Key performance insights
- Local File System Mode: Woodpecker achieved 450 MB/s—3.5× faster than Kafka and 4.2× faster than Pulsar—with ultra-low latency at just 1.8 ms, making it ideal for high-performance single-node deployments.
- Cloud Storage Mode (S3): When writing directly to S3, Woodpecker reached 750 MB/s (about 68% of S3’s theoretical limit), 5.8× higher than Kafka and 7× higher than Pulsar. While latency is higher (166 ms), this setup provides exceptional throughput for batch-oriented workloads.
- Object Storage Mode (MinIO): Even with MinIO, Woodpecker achieved 71 MB/s—around 65% of MinIO’s capacity. This performance is comparable to Kafka and Pulsar but with significantly lower resource requirements.

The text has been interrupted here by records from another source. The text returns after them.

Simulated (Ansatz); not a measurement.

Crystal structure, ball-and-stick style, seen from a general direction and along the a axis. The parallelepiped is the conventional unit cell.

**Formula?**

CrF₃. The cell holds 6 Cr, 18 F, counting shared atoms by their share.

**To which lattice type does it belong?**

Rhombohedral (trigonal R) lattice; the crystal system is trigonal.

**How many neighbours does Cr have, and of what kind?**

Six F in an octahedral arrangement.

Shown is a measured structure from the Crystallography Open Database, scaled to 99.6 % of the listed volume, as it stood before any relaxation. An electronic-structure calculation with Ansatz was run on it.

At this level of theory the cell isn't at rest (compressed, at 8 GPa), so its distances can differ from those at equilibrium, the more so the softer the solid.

Woodpecker is particularly optimized for concurrent, high-volume writes where maintaining order is critical. And these results only reflect the early stages of development—ongoing optimizations in I/O merging, intelligent buffering, and prefetching are expected to push performance even closer to theoretical limits.
Operational benefits
Woodpecker’s cloud-native architecture delivers significant operational advantages:
- Zero local storage management: Eliminates disk volume management, RAID configuration, and hardware failures
- Automatic scaling: Storage scales with cloud object storage without capacity planning
- Cost efficiency: Pay-as-you-go storage with automatic tiering and compression
- High availability: Leverages cloud providers’ 11-nines durability with fast recovery
- Simplified deployment: Two deployment modes (MemoryBuffer/QuorumBuffer) match different operational needs
- Developer-friendly: Faster environment setup and consistent architecture across all environments
These advantages make Woodpecker particularly valuable for mission-critical RAG, AI agents, and low-latency search workloads where operational simplicity is as important as performance.